Alicia Keys attracted a lot of popular curiosity in 2001 with Fallin', her beautiful debut tale of confused love-hurt inconsistency, and the album Songs in A Minor was book proof of a gorgeous new talent, selling over 6.2 million copies and nabbing Keys five Grammy awards. On her second album The Diary of Alicia Keys, Kanye West himself rolled up his sleeves to pitch in on the production side of things, and the album sold over 618,000 copies in the first week of release (sales have now reached around 8 million), won a 2005 Grammy for Best R 'n' B Album, and was also nominated for Album of the Year. On her third album As I Am, alongside the regular fixture of her beloved Krucial Brothers who helped sculpt Alicia's sound from the start, she worked with John Mayer, Marsha Ambrosius, and even Linda Perry. Despite drawing mixed reviews, As I Am went triple platinum in 2008 and won 3 Grammy Awards.

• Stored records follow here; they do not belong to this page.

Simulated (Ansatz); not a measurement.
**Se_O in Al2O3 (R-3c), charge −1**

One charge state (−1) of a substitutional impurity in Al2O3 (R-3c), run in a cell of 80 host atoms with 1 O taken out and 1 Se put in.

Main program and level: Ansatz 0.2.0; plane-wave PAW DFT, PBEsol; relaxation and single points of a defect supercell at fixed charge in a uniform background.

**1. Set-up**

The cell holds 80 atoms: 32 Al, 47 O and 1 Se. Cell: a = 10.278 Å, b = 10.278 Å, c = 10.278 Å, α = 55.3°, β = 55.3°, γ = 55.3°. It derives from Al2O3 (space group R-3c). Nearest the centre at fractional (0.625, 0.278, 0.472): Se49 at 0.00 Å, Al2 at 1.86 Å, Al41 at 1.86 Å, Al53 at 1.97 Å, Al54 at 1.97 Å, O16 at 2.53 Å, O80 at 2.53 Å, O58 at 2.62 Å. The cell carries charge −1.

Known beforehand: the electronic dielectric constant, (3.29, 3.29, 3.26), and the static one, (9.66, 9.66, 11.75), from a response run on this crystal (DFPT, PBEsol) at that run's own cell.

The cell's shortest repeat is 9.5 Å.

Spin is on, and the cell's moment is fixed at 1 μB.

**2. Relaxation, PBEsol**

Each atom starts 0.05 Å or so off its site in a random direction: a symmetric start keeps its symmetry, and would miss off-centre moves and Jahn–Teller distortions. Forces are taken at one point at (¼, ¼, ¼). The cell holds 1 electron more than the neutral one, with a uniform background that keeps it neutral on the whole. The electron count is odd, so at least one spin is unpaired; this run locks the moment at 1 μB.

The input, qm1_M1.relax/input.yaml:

She also sang the latest Bond theme song last October with Jack White, and currently features on Jay-Z's gigantic single Empire State of Mind.

The making of Keys' fourth studio album, The Element of Freedom, has been overshadowed by the singer's struggles with depression since losing a family member, but if you're expecting an album of dark psychological introspection, you won't find it. The sadder songs are, in typical Keys style, all about nothing more profound than love and sex (and why not?), and any expression of blues is balanced out by rising melodies - and the obligatory thrown in likeable chart-friendly pop songs.

As an example...

"Even if you were a million miles away, I could still feel you in my bed/... and even at the bottom of the sea I can still hear inside my head/And all that time you were telling me lies." - Try Sleeping With A Broken Heart

"All of my friends think I'm crazy for loving you/What they don't know is there's nothing else I can do/And it's too bad, 'cos love is blind." - Love is Blind

What the others say,/b>

"At times, it is like being force fed a bowl of semolina... Keys is the most frustrating of things: a stunning talent who's too happy to give the world more of which it already has a surfeit. Maybe next time she'll push herself further." - Simon Price, Independent

"A confident, well-crafted modern soul record that engages and rewards without doing anything too groundbreaking." - Killian Fox, Observer

So is it any good?

Well, it's true that all the classic Alicia landmarks are definitely still here; the shivering melodies led by sweet little chord shifts, gloriously powerful Gladys Knight-esque vocals, rattling drums, and - often missed as they are buried in amongst some truly infantile expressions of sentiment - occasional flashes of real lyrical honesty.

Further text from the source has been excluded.